Cross-conditional dependence in random walk models

Hi,

I have programmed two 1st-order random walk models that, in principle, should be equivalent but I obtain different results. The first model corresponds to a full-conditional formulation of a Poisson time series where each element of the series is conditioned to the rest of the series (both “past” and “future”), the second model corresponds to the traditional formulation of random walk time series where each observation is conditioned just on its past.

Specifically, the first of the models is:

data {
  int<lower=0> N;
  array[N] int<lower=0> y; 
}
parameters {
  real beta; 
  real<lower=0> sigma_phi; 
  vector[N] phi; 
}
model {
  y ~ poisson_log(beta + phi * sigma_phi);
  
  phi[1] ~ normal(phi[2],1);
  phi[2:(N-1)] ~ normal((phi[1:(N-2)]+phi[3:N])/2, 2^(-0.5));
  phi[N] ~ normal(phi[N-1],1);

  mean(phi) ~ normal(0, 0.001); 
}
generated quantities {
  vector[N] mu = exp(beta + phi * sigma_phi);
}

and the second

data {
  int<lower=0> N;
  array[N] int<lower=0> y; 
}
parameters {
  real beta; 
  real<lower=0> sigma_phi; 
  vector[N] phi; 
}
model {
  y ~ poisson_log(beta + phi * sigma_phi);
  
  for(i in 2:N){
    phi[i] ~ normal(phi[i-1], 1);
  }
  mean(phi) ~ normal(0, 0.001); 
}
generated quantities {
  vector[N] mu = exp(beta + phi * sigma_phi);
}

I have used improper flat prior distributions for beta, phi[1] (in the second model) and sigma_phi (on the positive real line). I have called these two models (“RW_fullcond.stan” and “RW_past.stan”) from R by doing

# Call to the full conditional model
data = list(N=length(y), y=y)
set.seed(123)
fit.RW.fullcond <- stan(file = "RW_fullcond.stan", data = data, chains = 3, iter = 5000)

# Call to the model conditioning on the past
set.seed(1)
fit.RW.past <- stan(file = "RW_past.stan", data = data, chains = 3, iter = 5000)

where I obtain the following summary statistics for sigma_phi:

summary(fit.RW.fullcond)$summary["sigma_phi",]
#    mean  se_mean       sd     ...
# 0.04345  0.00324  0.01735     ...
summary(fit.RW.past)$summary["sigma_phi",]
#    mean  se_mean       sd   ...
# 3.70e-01 3.15e-03 9.16e-02  ...

corresponding differences were also observed for phi, even for mu.
What are these differences due to? Does Stan maybe missunderstand the cyclic conditional relationships of the full conditional model? Should I avoid model formulations of that kind in Stan (JAGS and Nimble do not allow them)? Is this documented anywhere?

Thanks in advance.

I don’t think those models are equivalent. They condition on very different things. To be the same in Stan, the density p(\beta, \sigma_\phi, \phi | y, N) needs to be the same in both models (up to a constant factor that doesn’t depend on the parameters).
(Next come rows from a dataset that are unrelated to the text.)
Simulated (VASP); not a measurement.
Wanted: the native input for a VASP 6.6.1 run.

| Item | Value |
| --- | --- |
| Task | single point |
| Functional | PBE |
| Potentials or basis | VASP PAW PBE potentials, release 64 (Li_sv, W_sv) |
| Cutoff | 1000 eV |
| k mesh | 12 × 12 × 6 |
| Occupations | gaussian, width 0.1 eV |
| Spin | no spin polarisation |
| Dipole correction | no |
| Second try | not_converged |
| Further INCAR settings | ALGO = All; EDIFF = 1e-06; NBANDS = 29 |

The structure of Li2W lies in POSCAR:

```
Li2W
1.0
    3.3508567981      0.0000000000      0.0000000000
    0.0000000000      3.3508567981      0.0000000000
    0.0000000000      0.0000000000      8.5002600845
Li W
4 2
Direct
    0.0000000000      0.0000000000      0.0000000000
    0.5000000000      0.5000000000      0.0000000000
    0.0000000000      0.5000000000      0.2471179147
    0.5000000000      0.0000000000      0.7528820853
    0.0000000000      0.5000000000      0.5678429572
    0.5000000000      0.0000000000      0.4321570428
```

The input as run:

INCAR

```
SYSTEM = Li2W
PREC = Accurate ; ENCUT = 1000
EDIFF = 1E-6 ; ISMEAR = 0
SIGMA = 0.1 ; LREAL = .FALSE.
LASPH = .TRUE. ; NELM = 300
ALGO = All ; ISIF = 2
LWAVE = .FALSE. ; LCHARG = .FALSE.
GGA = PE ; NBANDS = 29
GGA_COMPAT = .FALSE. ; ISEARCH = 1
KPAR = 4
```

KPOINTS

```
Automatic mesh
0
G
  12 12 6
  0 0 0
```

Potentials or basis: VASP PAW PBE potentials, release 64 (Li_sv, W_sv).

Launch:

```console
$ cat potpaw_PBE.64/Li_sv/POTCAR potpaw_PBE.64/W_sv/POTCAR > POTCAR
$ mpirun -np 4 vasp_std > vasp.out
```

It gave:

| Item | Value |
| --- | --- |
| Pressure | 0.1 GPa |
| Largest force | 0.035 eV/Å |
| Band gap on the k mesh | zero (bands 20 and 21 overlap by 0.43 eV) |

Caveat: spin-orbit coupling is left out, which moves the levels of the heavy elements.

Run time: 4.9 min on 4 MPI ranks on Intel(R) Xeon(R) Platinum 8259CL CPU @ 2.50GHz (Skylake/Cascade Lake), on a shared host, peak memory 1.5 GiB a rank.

Maybe it’ll help to understand what Stan does. It’s not trying to understand anything. It literally treats every distribution statement (with ~) and target += statement as incrementing the underlying log density. Then it uses automatic differentiation on that target to sample. So if two Stan programs produce different answers, it’s because they define different log density functions. In order for two Stan programs to produce the same answer, the log density function needs to be the same up to a constant so that the derivatives are the same.

Stan’s using a scale-based normal distribution, so 2^-0.5 induces a sale of 1/sqrt(2).

Also, you can write

for(i in 2:N) {
  phi[i] ~ normal(phi[i-1], 1);
}

as

phi[2:] ~ normal(phi[:N], 1);

I also think it’d be clearer if you just wrote

phi[2:] ~ normal(phi[:N], sigma_phi);

rather than multiplying through by sigma_phi in the linear predictor for y. You can then declare phi as

vector<multiplier=sigma_phi> phi;

to produce the non-centered parameterization.